Last month, he and about 100 urban protesters stormed Fannie Mae’s headquarters, demanding it stop foreclosures on subprime houses — the same homes his group pressured Fannie to fund.
As usual, the bullying tactics worked: Fannie Mae is now reviewing every foreclosure, while increasing the number of mortgages it restructures by lowering interest rates and extending loan terms to make payments more affordable. The government-backed firm guarantees some 30% of the nation’s outstanding mortgages.
Marks founded Boston-based NACA last decade to fulfill his warped sense of the American dream. He thinks owning a home is a right, not a goal. And he thinks every American should have a house — even those who can’t pay for one.
Marks, who proudly calls himself a bank terrorist, has extorted billions of dollars from Citigroup and other large banks to subsidize uncreditworthy borrowers in the inner city, where he accused the banks of “redlining.”
In 2004, for example, he threatened to blow up a merger deal between Bank of America and Fleet Bank by complaining to regulators that the banks weren’t making enough loans to minorities under the Community Reinvestment Act. The banks, in turn, paid him off with $6 billion in mortgage commitments.
The nonprofit NACA uses such ransom money to fund its own mortgages to high-risk borrowers without requiring down payments or good credit. Marks considers such underwriting requirements “patronizing and racist.”
He boasts that 99% of the mortgage applications taken through NACA are approved, giving new meaning to the term “easy lending.” Listen to NACA’s pitch:
“Come to NACA, and regardless of how bad your credit is, regardless of how little you have saved, we will work with you for as long as it takes, until you are prepared for a mortgage better than what the wealthiest, most connected borrowers get.”
These are the standards NACA and ACORN and other bank terrorists foisted on the banking industry, using as their cudgel the Community Reinvestment Act, which mandates (under threat of severe penalty) that banks make inner-city loans to people who can’t afford them. Now these groups have the nerve to demonize the banks for the inevitable foreclosures.
How many of NACA’s borrowers default on NACA’s own loans? We don’t know. Marks won’t disclose his internal data.

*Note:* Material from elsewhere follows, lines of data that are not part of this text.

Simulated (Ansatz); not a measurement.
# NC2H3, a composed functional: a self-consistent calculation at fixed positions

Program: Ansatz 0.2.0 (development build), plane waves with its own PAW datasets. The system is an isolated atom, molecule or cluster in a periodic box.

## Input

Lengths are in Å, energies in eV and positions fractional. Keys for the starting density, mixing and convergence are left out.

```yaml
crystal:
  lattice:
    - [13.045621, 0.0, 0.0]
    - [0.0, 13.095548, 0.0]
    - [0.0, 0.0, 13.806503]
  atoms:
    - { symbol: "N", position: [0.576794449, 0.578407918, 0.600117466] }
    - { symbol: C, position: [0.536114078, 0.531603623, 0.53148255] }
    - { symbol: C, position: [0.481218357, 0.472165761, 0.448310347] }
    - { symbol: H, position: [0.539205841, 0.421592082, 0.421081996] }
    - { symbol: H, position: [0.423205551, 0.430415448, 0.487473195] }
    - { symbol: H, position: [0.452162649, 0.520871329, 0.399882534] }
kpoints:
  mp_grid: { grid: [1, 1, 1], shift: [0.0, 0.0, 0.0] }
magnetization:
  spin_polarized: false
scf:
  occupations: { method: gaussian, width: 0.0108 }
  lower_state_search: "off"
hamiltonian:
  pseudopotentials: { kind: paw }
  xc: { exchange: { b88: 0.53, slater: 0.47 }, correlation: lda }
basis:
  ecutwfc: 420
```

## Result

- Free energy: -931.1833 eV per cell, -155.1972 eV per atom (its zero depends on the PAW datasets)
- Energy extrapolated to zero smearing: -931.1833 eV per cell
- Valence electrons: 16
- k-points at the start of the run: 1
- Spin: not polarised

But by the end of the last decade, 8% of the mortgages NACA had arranged through Fleet Bank were delinquent, compared with the national average of 1.9%
Congress’ banking committee chiefs, Sen. Chris Dodd and Rep. Barney Frank, are also demanding banks stop foreclosures. And guess who they’ve invited to testify about that? That’s right: Marks, who has proposed stopping all resets on subprime adjustable mortgages and allowing late payments for up to 90 days.
Marks insists that regulators “force” lenders to restructure their loans to prevent foreclosures from going forward.
“For noncooperative lenders,” he says, “the regulators can and must impose ‘cease and desist’ orders.”
For future underwriting practices, Marks urges lenders to adopt the NACA model.
“NACA has done lending the right way,” he says. “No down payment. No closing costs. No fees. No perfect credit. At a below-market fixed rate.”
And no repayment or profit. Call it Marksism.